Every Nigerian has at least one of these kinds of Uncles in their family

1) Mr I’d get back to you

He’s the one that you ask for a favour and he always tells you he’d get back to you. The thing is, he never does. It’ll save everyone’s time and energy if he just said no.

2) The one that gives you money for “recharge card”

This is everyone’s favourite Uncle. He usually has a slight pot belly, and looks like he’s constantly enjoying life. He randomly gives you money for things like “recharge card” or to “buy lunch”. Whenever he comes around or calls you, you know your account will smile.

Your account after your Uncle calls to greet you

3) You don’t know what he does for a living

He is always wearing traditional clothes. You can never see him in jeans or a plain shirt. Either he’s wearing expensive lace, or very expensive kaftans. Nobody in the house knows what he does for a living, but he’s always taking long calls and going on business class trips. He simply describes himself as a business man. Anyways, better keep EFCC’s number on speedial. E get why.

4) The man of many families

This is the Uncle that they usually call family meetings to discuss. You can never ask him “how is your family?” because the answer will be “which one?” He probably has a child in every local government area. If he dies, you might finally have a better understanding of just how many women he had gotten pregnant or married secretly. Like how Abacha’s money pops up randomly, that’s how his children will pop up.

5) The cool Uncle

He’s probably around your age and is the last born in your family. He let’s you have fun, and gives the most relatable advice. He knows all the best places to hangout, and gets you invites to the coolest parties and concerts. He’s the reason your holidays are always so fun.

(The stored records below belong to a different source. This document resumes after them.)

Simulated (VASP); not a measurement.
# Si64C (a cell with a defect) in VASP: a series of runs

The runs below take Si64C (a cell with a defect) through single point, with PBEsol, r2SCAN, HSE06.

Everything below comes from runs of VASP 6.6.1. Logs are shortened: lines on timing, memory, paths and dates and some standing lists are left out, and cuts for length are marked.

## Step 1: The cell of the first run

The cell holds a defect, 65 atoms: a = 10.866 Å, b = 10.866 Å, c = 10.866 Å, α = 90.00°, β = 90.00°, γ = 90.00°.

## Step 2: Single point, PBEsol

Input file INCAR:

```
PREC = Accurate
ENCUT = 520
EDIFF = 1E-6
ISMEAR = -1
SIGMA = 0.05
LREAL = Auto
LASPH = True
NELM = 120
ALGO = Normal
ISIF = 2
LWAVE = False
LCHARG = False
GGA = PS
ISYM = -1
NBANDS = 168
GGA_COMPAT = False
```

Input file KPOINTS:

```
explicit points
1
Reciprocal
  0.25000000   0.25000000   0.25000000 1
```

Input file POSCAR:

6) The one women can’t wear short clothes around

This is the Uncle that whenever he comes around, all the women in the family are struggling to cover up. He’s worse than a pervert and has probably abused a woman in the family before. However instead of actually doing anything about it, the family keeps quiet and continues to protect him.

7) Sugar daddy Uncle

He always has women calling his phone and the phrases he uses the most are “I’ll settle it”, “I’ll make a transfer”, and “How much?” Please, if he’s still looking for a sugar baby, send him our way.

8) Community drunkard

He’s the reason the drink budget in your family is very large whenever they’re having social events. He drinks so you don’t have to, and therefore is the true hero. He also always does something silly that makes for very interesting stories.

9) Perspire to aspire so you can acquire your desire

This is the Uncle that is always buying you self help books and asking for your 35 year plan. Sometimes you want to pour water on his suit so he can relax.